Burning bylaw strikes appropriate balance
The recent letters to the editor from opponents of open burning demonstrate much that is wrong with public discourse today.
They discount or ignore the fact that there are any benefits to burning, and exaggerate the downside. Worse, they attack the character of people who support burning. One of the writers stated that no one who supports open burning deserves any consideration unless they have been “educated” to think as she does. Another relied on divisive class warfare rhetoric to suggest that owners of large properties are elites that gain an undeserved economic benefit from using open burning as a tool to maintain their properties. And a third calls up the spectre of greenhouse gases (when in reality the burning of yard waste is a carbon-neutral exercise) and infers that anyone who supports open burning is “dumb”.
Ultimately, they all want to use the power of the state to impose yet another unwarranted, inefficient, and expensive restriction on others who happen to have a different opinion than they do.

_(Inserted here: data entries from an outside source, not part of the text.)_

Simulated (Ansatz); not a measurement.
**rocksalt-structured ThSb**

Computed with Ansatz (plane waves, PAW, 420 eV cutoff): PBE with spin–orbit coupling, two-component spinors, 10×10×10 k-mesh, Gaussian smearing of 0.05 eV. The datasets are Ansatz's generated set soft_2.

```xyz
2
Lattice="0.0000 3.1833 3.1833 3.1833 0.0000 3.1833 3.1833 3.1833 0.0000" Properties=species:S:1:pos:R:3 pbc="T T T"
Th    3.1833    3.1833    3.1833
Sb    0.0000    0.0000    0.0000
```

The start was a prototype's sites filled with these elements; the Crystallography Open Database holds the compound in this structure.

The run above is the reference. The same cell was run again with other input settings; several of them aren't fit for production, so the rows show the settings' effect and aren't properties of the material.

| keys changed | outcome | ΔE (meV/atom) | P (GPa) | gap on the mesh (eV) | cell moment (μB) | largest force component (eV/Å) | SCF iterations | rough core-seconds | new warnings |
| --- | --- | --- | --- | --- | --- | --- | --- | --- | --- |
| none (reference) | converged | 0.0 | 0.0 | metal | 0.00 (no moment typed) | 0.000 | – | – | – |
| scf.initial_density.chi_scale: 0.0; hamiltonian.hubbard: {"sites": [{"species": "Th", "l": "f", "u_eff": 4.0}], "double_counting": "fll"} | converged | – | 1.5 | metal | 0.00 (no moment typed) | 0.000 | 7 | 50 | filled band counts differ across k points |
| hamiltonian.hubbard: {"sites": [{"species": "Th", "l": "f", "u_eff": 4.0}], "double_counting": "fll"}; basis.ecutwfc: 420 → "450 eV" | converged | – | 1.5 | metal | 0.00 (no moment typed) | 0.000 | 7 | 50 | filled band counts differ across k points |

There is zero evidence that burning in accordance with the bylaw (that is, dry material on days when there is a good venting index) poses any substantive risk to human health or the environment. The problem arises when people burn wet material on days without a good venting index in contravention of the bylaw. The expanded fall burning window enhances compliance by making more of those rare good venting index days available to people who want to burn responsibly.
Kudos to North Cowichan municipal council for the recent changes to the open burning bylaw. They have struck an appropriate balance between the benefits and the drawbacks of outdoor burning.